Книга: Embedded Linux development using Eclipse

7.2.1 Extensions and Extension Points

7.2.1 Extensions and Extension Points

Fundamentally, extensions and extension points are how plug-ins communicate with the Eclipse platform and with each other. Conceptually, you can think of an extension point as a socket and an extension as a plug that mates with the socket.

Extension points define places where the Eclipse platform can be extended by plugging in additional functionality in the form of extensions. The current Eclipse platform exposes around 200 extension points in the following categories:

• Platform Runtime: Controls the global behavior of Eclipse itself. If you wanted to write an application based on the Eclipse platform, this is the place to start.

• Workspace: Contains extension points for managing projects, such as resource builders (build tools), markers, project life-cycle behavior, and team behavior.

• Platform Text: Facilities for extending editors.

• Workbench: Manages the user interface. This is the largest class of extension points and includes things like support for new views and editors, key bindings, drag-and-drop operations, and additional panels in the Preferences dialog.

• Team: Extension points to manage sharing of project resources, such as folders and files, among team members.

• Debug: Controls application launching as well as debugging. Includes extension points for both behavior and user interface functionality.

• Console: A set of three extension points for managing console views.

• User Assistance (in other words, Help): Facilities to extend the Eclipse Help engine. You can add new HTML help pages and cheat sheets, extend the table of contents, and access the search engine.

• Language Toolkit: Extension points that support refactoring.

• Other: Provides access to the underlying Ant infrastructure. Facilities include read-only content viewers and specialized search pages.

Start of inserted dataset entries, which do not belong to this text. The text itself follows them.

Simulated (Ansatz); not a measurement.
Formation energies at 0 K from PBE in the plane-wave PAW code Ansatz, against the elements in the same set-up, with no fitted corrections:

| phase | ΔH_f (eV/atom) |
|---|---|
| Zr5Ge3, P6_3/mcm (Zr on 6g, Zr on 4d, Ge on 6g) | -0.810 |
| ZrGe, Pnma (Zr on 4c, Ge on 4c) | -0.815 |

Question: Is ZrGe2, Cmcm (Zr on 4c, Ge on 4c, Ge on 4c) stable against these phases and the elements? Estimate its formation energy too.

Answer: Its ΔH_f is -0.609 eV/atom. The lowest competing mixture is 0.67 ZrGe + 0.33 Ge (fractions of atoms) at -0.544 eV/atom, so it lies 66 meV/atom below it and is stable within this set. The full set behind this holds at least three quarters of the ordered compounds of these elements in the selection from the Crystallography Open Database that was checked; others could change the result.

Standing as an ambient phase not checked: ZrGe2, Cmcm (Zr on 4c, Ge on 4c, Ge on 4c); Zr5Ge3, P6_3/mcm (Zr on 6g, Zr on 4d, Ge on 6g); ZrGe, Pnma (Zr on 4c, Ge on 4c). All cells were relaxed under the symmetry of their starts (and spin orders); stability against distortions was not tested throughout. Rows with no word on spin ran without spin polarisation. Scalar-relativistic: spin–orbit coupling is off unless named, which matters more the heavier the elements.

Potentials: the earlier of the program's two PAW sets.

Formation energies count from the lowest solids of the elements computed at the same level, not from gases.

The Platform Plug-in Developer Guide in the Eclipse online documentation provides a thorough description of all the extension points and this is, in fact, the best place to get familiar with what the various extension points represent.

Extensions in turn provide the additional functionality that plugs into the extension points. This is what plug-ins generally do. They extend Eclipse functionality by “plugging in” to extension points.